Re: Demand for frac sand

Post by ddlopata084 »

A couple additional comments. Spears' brothers latest podcast (The Drilldown) had some interesting comments about the Permian situation.

They believe Permian producers will continue to drill at a higher rate - but not complete wells as they wait for the new pipes to come online, growing Permian DUCs from 3500 now to 7000 by mid-next year (Whole of US only has 8000 oil DUCs now).

They believe frack crews are going to be laid off, will be the slowest element to return (folks move to other basins) and they will be the limiting factor to Permian completions and the return of growth (more so than the pipelines) in 2H - 2019.

The one takeaway for me was - when those crews start coming back and adding to the baseline drilling and fracking (pipes can handle about 3.5 mmbbls/day now with Permian bbls/day at about 3.3M now, so 200 mbbls/day from limit), the Permian is going to need one heck of a lot of sand...

Seems like there could be a spike in sand volume in the 2H - 2019 as the frack crews return to add incremental fracks to baseline???

That's why the current oversupply of sand and poor spot market seems very temporary to me, and the discussion of contracts being broken is a too extreme worst case (HCLP has excellent contracts at good prices).

Another interesting discussion from a couple podcasts ago - if they world needs 1.5 mmbbls/day new supply next year, they believe the rest of the world can only supply about 500 mbbls/day, which means the US needs to supply 1 mmbbls/day incremental new volume!!

And we all know US production has been flat for some months (and Permian isn't going to do it, at least not in 1H19 and perhaps all of 2019), as mentioned by Dan on the board...

And another wild card, assume Colorado votes in prop 112? The final implications of that outcome could take time to reveal themselves (state legislature could modify or overturn), but it is immediately effective...

Lot of risks to the upside for oil prices...
dan_s
Posts: 37281
Joined: Fri Apr 23, 2010 8:22 am

Re: Demand for frac sand

Post by dan_s »

I was just discussing with one of our members that if the DJ Basin becomes "off limits" because Proposition 112 passes, it will slow U.S. oil production growth. The DJ Basin is one of the top five oil producing areas in the United States.

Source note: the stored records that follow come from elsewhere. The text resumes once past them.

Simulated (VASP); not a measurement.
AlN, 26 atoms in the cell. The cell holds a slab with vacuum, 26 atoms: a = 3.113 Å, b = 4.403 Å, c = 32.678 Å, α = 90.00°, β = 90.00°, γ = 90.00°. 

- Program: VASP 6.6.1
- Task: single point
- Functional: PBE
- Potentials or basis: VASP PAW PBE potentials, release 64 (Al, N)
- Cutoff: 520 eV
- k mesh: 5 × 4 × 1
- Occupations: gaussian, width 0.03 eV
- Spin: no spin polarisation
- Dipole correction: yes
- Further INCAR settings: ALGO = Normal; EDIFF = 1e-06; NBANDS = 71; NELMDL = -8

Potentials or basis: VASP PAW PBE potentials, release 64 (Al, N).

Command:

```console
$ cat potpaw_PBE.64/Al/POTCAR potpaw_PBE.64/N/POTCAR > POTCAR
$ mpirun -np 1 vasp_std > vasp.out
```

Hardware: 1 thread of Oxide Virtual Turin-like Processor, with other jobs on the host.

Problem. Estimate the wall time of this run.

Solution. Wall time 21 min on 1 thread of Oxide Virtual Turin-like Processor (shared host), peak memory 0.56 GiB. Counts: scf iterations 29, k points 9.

Regarding frac sand demand: The only way that there is a significant long-term decline in frac sand demand is if we see a significant decline in horizontal drilling. I see ZERO chance of that happening.

So what if there is a short-term increase in DUC wells. Those wells all need to be completed eventually.

We will be sending out an updated profile on Plains All American Pipeline LP (PAA) tomorrow. They are the #1 midstream company serving the Permian Basin. They are working hard to solve the takeaway capacity issue. It will be solved because there is HUGE money at stake.